As far as I know, glass is a non-crystalline amorphous solid. Does glass exist in crystalline forms? Or is it the definition of glass that it's non-crystalline, in which case my question is based off of a false assumption?
"Lead crystal" usually refers to glass cut decoratively to partly resemble the facets of a cleaved crystal, so it's not really misleading, considering that most people recognise crystals by their faceted shape rather than their internal structure.
I looked into "crystalline glass" after being astonished at this term in a promotion involving what looked like ordinary glassware, with no flat surfaces. In European rules, "lead crystal" implies more than 24% lead oxide in the formula. There have been concerns about lead leaching from lead glass, so that alternatives such as barium have been replacing lead. Manufacturers are permitted to call low-lead or "lead-free" glass "crystal glass" or "crystalline glass". That seems a gross deception in the case that drew my attention, but in glass with similar designs to cut lead glass, perhaps not, although "crystalline" still seems more of a misnomer than "crystal".
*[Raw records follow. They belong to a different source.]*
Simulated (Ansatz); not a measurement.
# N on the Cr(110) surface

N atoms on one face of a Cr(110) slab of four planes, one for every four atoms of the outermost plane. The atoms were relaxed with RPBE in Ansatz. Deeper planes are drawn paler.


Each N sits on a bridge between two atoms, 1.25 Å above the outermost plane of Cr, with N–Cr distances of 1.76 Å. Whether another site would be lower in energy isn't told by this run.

Glass is by definition amorphous. If you were to crystallize it then it would be considered a ceramic, even though compositionally you have not changed your material. Often times the crystallization may occur as a result of slow cooling rates which then allows the formation of ordered arrangements of atoms (crystals) which are usually disallowed by more rapid cooling.
Sometimes partial crystallization occurs and is even desired. This produces a "glassy-ceramic" material which can give the best of both materials. Corelleware is famously strong and durable because its structure consists of ceramic particles in a glass matrix. This also gives it it's famous million needle-like shards when broken.